With a number of states having trouble getting enough police officers to patrol the streets, it’s frustrating when those in office can’t do their job. But what’s worse is when someone takes advantage of her office for political gain.
I’m speaking about Democrat Kim Gardner, who currently serves as circuit attorney for St. Louis. However, that may soon change, considering she’s under investigation for ethics violations.
According to the St. Louis Post-Dispatch, Gardner is under investigation for misconduct surrounding a 2018 criminal case against former GOP Missouri Gov. Eric Greitens. It’s a very messy case, but Gardner is basically accused of failing to provide or omitting witness statements that would’ve been favorable to Greitens’ defense. For good measure, she also allegedly collaborated with former FBI agent William Don Tisaby, who made several false statements about Greitens. Under oath, mind you.
Tisaby is already facing justice in the matter, having pleaded guilty to evidence tampering as well as lying in a state court back in March. But the real question is what will happen to Gardner, who, according to Greitens, is “the worst type of public official, corrupt and crooked.”
This month, a panel in the case recommended that Gardner be reprimanded, though a final decision has not been revealed just yet. However, considering the level of her misconduct, there’s no reason whatsoever she should be let off the hook.
When you take an oath in public office, you are there to serve the public. Period. Not your own personal needs, not the needs of those around you. Your job is to fulfill your role to take care of those in your community.
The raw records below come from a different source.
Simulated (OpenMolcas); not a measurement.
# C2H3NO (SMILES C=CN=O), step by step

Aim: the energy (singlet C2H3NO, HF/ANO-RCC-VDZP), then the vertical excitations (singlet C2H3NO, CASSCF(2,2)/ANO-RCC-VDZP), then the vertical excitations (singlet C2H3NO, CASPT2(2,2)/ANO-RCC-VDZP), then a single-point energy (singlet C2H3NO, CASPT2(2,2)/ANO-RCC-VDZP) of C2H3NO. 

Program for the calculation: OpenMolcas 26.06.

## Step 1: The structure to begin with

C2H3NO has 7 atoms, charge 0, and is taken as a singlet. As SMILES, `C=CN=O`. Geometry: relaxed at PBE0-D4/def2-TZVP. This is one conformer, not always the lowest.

Instead, Gardner was simply looking out for herself. Failing to address Tisaby about telling the truth is incredibly questionable — not to mention, according to the panel, “one of the most basic responsibilities of a prosecutor.”
The only thing that would allow Gardner to get off the hook is the fact that Greitens was not convicted in the case. He was accused of taking a semi-nude photo of a woman without her permission, but the charges were eventually dropped. With that, Gardner may use the defense that because the evidence used against Greitens was dismissed, there’s nothing to hold against her. I can assure you this is far from the case.
There have been several recommendations for Gardner to be reprimanded and, with a further decision from the panel, charged. She even admitted herself that she “should have been more vigilant in ensuring the prosecution’s discovery obligations.” She admitted it. That leaves me wondering just what the panel, as well as the Missouri Supreme Court, is waiting on when it comes to a decision such as this.
And here it is: the fact that Gardner does not have a criminal history. The panel claimed that Gardner’s failure to produce relevant information was “more an issue of negligence than intentional non-disclosure.”
But, again, she admitted that what happened was a significant error. If she’s let off with a slap on the wrist (in this case, a $750 fine), what’s to stop her from making such an error again? One that could affect a public official or, worse yet, a citizen she swore to protect when she took office?
With Tisaby’s conviction, one can hope that the panel won’t just blindly brush this aside. This is an abuse of office, plain and simple. Gardner was simply trying to take down Greitens — without reasonable evidence, no less.